In early 1914, oil fever swept Calgary and other parts of southern Alberta. Investors lined up outside makeshift brokerage houses to get in on exploration activity triggered by the 1914 discovery of wet gas and oil at Turner Valley, southwest of Calgary. So great was the excitement that, in one 24-hour period, investors and promoters formed more than 500 “oil companies.” Incorporated a year earlier, the Calgary Stock Exchange was unable to control some of the unscrupulous practices that relieved many Albertans of their savings.
The discovery well that set off this speculative flurry belonged to the Calgary Petroleum Products Company, an enterprise formed by W.S. Herron, William Elder and A.W. Dingman. Named Dingman No. 1 after the partner in charge of drilling, the well produced natural gas dripping with condensate, sometimes referred to as naphtha. Stripped from the gas, this hydrocarbon mixture was pure enough to burn in automobiles without refining; it became known as “skunk” gasoline because of its distinctive odour.
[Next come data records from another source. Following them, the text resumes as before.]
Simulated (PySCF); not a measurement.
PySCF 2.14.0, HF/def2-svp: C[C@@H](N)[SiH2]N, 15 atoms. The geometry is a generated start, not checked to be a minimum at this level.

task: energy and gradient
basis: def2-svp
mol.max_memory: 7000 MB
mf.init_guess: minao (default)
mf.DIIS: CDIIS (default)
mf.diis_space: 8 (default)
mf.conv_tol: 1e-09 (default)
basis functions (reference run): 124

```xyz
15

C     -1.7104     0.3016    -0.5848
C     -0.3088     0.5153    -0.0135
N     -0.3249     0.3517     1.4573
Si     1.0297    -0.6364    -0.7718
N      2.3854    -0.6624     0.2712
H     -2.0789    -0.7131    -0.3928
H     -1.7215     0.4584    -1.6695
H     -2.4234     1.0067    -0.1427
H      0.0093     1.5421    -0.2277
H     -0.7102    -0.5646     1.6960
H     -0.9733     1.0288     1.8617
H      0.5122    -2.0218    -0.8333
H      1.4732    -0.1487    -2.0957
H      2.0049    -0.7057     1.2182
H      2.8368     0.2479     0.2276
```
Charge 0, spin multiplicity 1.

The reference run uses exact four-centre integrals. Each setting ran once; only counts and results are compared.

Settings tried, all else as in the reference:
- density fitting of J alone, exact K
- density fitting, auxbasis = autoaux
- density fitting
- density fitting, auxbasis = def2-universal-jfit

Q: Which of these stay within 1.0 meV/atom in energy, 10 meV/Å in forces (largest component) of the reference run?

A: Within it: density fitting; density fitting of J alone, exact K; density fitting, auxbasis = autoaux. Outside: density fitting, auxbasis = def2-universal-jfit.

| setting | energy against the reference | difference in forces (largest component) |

Pioneered in Turner Valley, natural gas liquids extraction eventually became an important Canadian industry in its own right, as the story of its development illustrates.
The Dingman well and its successors were really “wet” natural gas wells rather than true oil wells. The high expectations raised by the initial discovery gave way to disappointment within a few years. Relatively small volumes of liquids flowed from the successful wells. By 1917, the Calgary City Directory listed only 21 “oil mining companies” compared with 226 in 1914.
Drilling continued in Turner Valley, however, and in 1924 came another significant discovery. The Calgary Petroleum Products Company, reorganized as Royalite Oil Company, drilled into Paleozoic limestone. The well blew out at 1,180 metres (3,871 feet).
The blowout at Royalite No. 4 was one of the most spectacular in Alberta’s history. Initially flowing at 200,000 cubic metres per day, the flow rate increased to some 620,000 cubic metres per day when the well was shut in. The shut in pressure continued to rise and, when the gauge read 1,150 psi (7,930 kilopascals), the drillers ran for their lives. In 20 minutes, 939 metres (3,081 feet) of 8 inch (20.3-centimetre) and 3,450 feet (1,052 metres) of 6 inch (16-centimetre) pipe - together weighing 85 tonnes - rose to the top of the derrick. The well blew wild, caught fire, and destroyed the entire rig. The fire blazed for 21 days. Finally, wild well control experts from Oklahoma used a dynamite explosion to blow away the flames. They then applied the combined steam flow of seven boilers to keep the torch from lighting again.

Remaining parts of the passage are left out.